Saturday, January 12, 2013

Growing

As 2012 drew to a close, I took a few minutes to reflect on each of my posts last year. What I realized very much surprised me. When I started my blog four years ago, my posts were generally brief and relatively hokey, something only a grandmother could love. As time has passed, I have grown, investing more in telling the story behind each photo, trying to paint a more complete picture of the life we live. Some of my posts continue to be dismal, but many of them are actually very funny and several have made me cry.

I have been more free to be honest, more free to be the person many of you know and tolerate. I have posted horrifying pictures of myself and cursed more than I know my mother-in-law is comfortable with. But what you see isn't always what you get.  David and I have been working on something for exactly one year, and have shared our plan with just a few people.  But sometimes, life does take a village, and I am hoping you will be a part of ours.

When I tell you that watching The Blind Side changed my life, I am not exaggerating (for those of you who don't know, The Blind Side chronicles the true story of a family that takes in a teenage boy and the tremendous impact they have on each other's lives). We were headed back from Wyoming, where we had just spent several days with my extended family -- people I love dearly and don't see nearly often enough. At the time, Morgan was just getting ready to turn three and David and I were talking about whether we wanted more children. 

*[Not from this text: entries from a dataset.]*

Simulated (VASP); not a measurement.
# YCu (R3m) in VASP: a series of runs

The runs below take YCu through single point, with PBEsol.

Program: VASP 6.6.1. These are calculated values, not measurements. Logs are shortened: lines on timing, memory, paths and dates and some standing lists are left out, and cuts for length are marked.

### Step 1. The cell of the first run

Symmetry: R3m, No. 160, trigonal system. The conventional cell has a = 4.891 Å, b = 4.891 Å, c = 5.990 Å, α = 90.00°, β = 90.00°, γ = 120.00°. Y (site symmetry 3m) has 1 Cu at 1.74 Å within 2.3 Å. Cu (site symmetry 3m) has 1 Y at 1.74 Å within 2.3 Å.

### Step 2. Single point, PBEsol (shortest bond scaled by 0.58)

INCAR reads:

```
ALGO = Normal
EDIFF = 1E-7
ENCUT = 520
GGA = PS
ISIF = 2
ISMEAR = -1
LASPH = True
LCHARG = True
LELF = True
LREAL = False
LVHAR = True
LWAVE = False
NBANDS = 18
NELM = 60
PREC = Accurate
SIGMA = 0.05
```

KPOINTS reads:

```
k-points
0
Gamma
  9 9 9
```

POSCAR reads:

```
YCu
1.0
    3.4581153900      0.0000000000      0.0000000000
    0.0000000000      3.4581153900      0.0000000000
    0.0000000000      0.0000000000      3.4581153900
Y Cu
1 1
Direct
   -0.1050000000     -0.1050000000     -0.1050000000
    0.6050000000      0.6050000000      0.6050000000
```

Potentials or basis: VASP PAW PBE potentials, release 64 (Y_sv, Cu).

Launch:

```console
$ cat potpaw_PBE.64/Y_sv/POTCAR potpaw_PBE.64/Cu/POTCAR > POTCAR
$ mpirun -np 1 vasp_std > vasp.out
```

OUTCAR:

As we rode home, I turned to him and said, "I think we should adopt. Not a brand new baby, but a little child. Maybe a little boy." We talked about how fortunate we are, how loving our family is, and how much room we have in our hearts for another little person. We talked about how hard life can be, and how much it would mean to make life a little less hard for someone else. We talked about how joyous childhood should be and how heartbreaking it is when it's not.

We talked about it for 6 months before we started filling out the application. Since then, we've taken classes, interviewed other adoptive families, and have gotten on a first-name basis with much of the staff at Health and Welfare. But for the most part, we've just waited. Waited to meet a person to bring into our hearts, waited to know how and when our family might grow, waited to know when our family will be complete.

We're still waiting. But I am hopeful, and I am optimistic. And there's part of me that knows sharing our story takes us one step closer to making this all a reality. I don't know when or where or how. But I know. And I am excited to see where this adventure takes us. Because, really, who wouldn't want our daughter as a big sister?


2 comments:

Patty said...

Amy, David & Morgan, How beautiful your post is! It doesn't matter where a precious child comes from... all that matters are he/she is love and cherished. When that little special someone comes into your life & our lives we will love them so much. Yes - Morgan will make either a fabulous Big Sister or a fabulous Little Sister to the child God is preparing to send to your loving family, to make them whole! You all are perfect for being able to extend your family and provide such love & greatness. We are excited for the future :) Love, Mom

Natalie Jane said...

How wonderful to open your heart and home to a child. What a blessing you will be.